02 Jul 2014 7:14 AM | Anonymous member (Administrator)

Honolulu Star Advertiser

Industrial food complex hastening climate change

By Gary Hooser and Simon Russell

POSTED: 01:30 a.m. HST, Jul 02, 2014

In Hawaii, the debate over the safety of GMO products often centers around eating the food or being exposed to chemicals used in its production.

Both are important, even urgent, concerns. But there is another that may be just as urgent: the impact of industrial food systems on climate change.

Most experts agree that warning bells should sound when atmospheric carbon dioxide (CO2) levels reach 350 parts per million (ppm). But according to National Oceanic and Atmospheric Administration, CO2 levels last year exceeded 400 ppm and are rising. Climate change is real and its impacts are far-reaching, especially for island communities such as ours.

The global food system is responsible for about half of greenhouse gases (GHG), according to the United Nations Food and Agriculture Organization.

Worldwide food production is generally put into two categories:

» The "industrial food complex," characterized by large-scale commodity crops (corn, soy, wheat, canola, sugar beet), concentrated animal feeding operations (CAFOs) fed by those commodity crops, and the processed food industry which uses these two sources for raw materials.

» The "traditional food web," small-to-medium family farms, which do not grow commodity crops for industrial food. This includes pasture-fed animal operations, sustainable fish harvesting and organic farms.

According to the International Assessment of Agricultural Knowledge, Science and Technology for Development's (IAASTD) Global Report undefined a joint program of the World Bank, World Health Organization and United Nations undefined traditional food produces 70 percent of what the world's human population eats but taxes resources only 30 percent. Conversely, industrial food provides 30 percent of the world's food and uses 70 percent of resources. This means industrial food is putting 5.4 times the GHG into the atmosphere for every calorie of food it produces compared to traditional food.

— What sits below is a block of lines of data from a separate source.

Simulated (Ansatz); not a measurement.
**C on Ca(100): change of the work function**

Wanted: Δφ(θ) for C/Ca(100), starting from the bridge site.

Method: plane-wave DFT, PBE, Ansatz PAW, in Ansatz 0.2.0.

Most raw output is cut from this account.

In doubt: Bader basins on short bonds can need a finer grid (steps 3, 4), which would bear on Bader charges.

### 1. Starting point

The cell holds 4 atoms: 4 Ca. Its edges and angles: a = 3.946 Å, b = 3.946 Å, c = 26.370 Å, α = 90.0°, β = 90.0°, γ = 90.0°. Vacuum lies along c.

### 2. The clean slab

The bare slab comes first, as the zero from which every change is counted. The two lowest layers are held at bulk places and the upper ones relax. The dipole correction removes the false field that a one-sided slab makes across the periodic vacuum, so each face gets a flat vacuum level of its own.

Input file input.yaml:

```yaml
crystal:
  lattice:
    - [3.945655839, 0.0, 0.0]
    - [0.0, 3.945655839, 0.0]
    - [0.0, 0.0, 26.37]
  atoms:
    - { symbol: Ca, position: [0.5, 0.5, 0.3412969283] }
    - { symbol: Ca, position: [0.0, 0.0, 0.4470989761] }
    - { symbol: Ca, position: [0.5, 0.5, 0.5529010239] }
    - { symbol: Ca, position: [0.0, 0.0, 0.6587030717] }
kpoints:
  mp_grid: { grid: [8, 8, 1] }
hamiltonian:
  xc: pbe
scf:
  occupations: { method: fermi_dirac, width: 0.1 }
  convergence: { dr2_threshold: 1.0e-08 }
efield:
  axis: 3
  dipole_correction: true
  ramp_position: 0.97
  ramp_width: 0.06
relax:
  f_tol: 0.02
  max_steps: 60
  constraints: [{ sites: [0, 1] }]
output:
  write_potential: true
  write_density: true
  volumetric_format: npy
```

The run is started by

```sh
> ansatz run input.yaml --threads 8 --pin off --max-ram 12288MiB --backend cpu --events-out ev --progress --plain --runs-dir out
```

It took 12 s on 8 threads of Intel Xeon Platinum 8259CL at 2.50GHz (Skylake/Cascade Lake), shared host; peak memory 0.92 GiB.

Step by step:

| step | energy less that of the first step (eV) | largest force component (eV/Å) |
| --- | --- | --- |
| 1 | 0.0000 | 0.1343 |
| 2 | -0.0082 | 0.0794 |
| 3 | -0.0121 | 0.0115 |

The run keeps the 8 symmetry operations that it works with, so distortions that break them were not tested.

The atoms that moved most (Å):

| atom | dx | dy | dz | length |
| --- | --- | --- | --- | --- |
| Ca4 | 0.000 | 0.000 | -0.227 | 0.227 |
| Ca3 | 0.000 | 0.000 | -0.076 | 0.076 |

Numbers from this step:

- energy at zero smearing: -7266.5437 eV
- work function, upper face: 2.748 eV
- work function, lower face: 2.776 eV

In the U.S., over 75 percent of food on chain grocery store shelves is from industrial food. The impacts on our planet:

» Industrial agriculture uses 26 times as much fossil fuel today to produce one calorie of food as it did in 1940.

» It takes 10 calories of fossil fuel to produce one calorie of CAFO meat.

» CAFOs create effluent lagoons the size of lakes that emit enormous amounts of methane. Methane is 21 times more potent of a GHG than CO2.

» Synthetic nitrogen fertilizers used in industrial farming off-gas nitrous oxide, which is 310 times stronger than CO2 as a GHG.

» As oceans become more acidic from GHG retention, a life-sustaining planet needs to rely increasingly on soil to function as its "kidneys," sequestering carbon out of the atmosphere. Industrial food, with its heavy reliance on herbicides, changes the microbial balance of soil, and mono-cropping doesn't allow soil to replenish.

How do we slow down this runaway train?

The first step is to restrict and regulate the actions of large corporations through the political process. Industrial food consists of the world's largest companies driven to further their profit agenda through international trade agreements such as the Trans-Pacific Partnership while externalizing their costs onto the communities in which they operate.

The industrial food complex claims the mantra of "feeding the world." But according to the IAASTD, the traditional food web feeds the 2 billion people at the bottom of the economic ladder almost exclusively with no help from industrial food.

Bottom line: We need to counteract the misinformation put out by the multinational corporations, weed out the politicians working for industrial food, and elect leaders who will implement the more resource-conscious policies of traditional food systems.

Experts estimate it will take 50 years to restore natural soil content to pre-industrial farming levels, thus reducing GHG emissions by 23-30 percent.

It will take bold community action to start this reversal and reinvigorate inspired political leadership. We are hopeful. We believe Hawaii has already begun to turn the tide in that direction. And, like many people across these islands, we believe that if any community is up for this challenge, it is ours.